Doctor Who recap - 'The Rebel Flesh'
By Wayne Hall May 22, 2011, 15:52 GMT
The TARDIS arrives in Earth\'s future at a factory where human doppelgangers, ‘Gangers,’ are used as manual laborers. A solar tsunami frees the Gangers, and the original people they are based on must decide whether to accept their counterparts or eliminate them.”
The ‘Who’ Crew tackles a familiar concept in science fiction--what is it that makes us human?
Here’s the description: “The TARDIS arrives in Earth's future at a factory where human doppelgangers, ‘Gangers,’ are used as manual laborers. A solar tsunami frees the Gangers, and the original people they are based on must decide whether to accept their counterparts or eliminate them.”
It’s unusual when ‘Doctor Who’ tells a story in several parts, so that makes this episode, the first of a two-parter, something different.
There are some important points to bring out about this episode. First is “The Flesh,” a programmable substance that can accept the personality and memories of a person, keeping the original person safe since he or she can be downloaded into another body.
When the solar tsunami hits, the connection between Original and Ganger is cut, leaving what seems to be two versions of the same person. After all, both have pretty much the same memories, the same skills, the same appearance.

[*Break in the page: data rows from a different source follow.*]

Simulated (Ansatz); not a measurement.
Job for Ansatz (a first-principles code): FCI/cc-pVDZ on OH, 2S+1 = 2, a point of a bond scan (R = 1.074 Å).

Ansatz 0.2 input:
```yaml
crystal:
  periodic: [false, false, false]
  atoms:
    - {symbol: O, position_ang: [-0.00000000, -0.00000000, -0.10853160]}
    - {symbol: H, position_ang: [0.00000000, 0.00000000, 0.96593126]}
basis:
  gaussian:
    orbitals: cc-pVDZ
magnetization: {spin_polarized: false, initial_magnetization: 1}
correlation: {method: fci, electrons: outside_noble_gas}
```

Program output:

Second is Rory’s role in this story. Matt Smith’s Doctor is pretty intellectual, which makes him very curious, but he doesn’t always feel much compassion for others. Rory, since he’s a nurse, really can be touched by the distress of others, and he grows attached to one of the Gangers who needs his protection.
This is a good development because it gives every member of the “Who” Crew his or her own role and personality. That’s important now that there are three people travelling in the TARDIS instead of the usual duo. Rory needs a reason for being there, and this is a good one.
Another cool part of the episode is the mix of old and new in a castle, always something that British TV can do much better than we can in the States. It adds a level of mystery, of oddity to the hour.
But the thing that surprised me the most was the development of a Ganger of the Doctor. That’s going to make things very interesting going forward because it levels the playing field. Normally, the Doctor is referred to as “the smartest person in the room.” How will he react when that’s not true? Should be interesting!
The pacing does drag at times, and until the Gangers’ appearance takes on its less-than-human appearance most of the time, it can be a little confusing as to just who is who. But it does become clearer near the end of the episode. The actors do a good job with the storyline, though.
But this is a story about a subject near and dear to science fiction for decades, and that is: Just what is it that makes us human? Is it our memories? Is it our appearance? Is it our experience?
I was fascinated that the one thing that both the Gangers and the Originals had in common is the ease in which they both want to go to war with each other. Maybe there isn’t all that much different between the two groups after all.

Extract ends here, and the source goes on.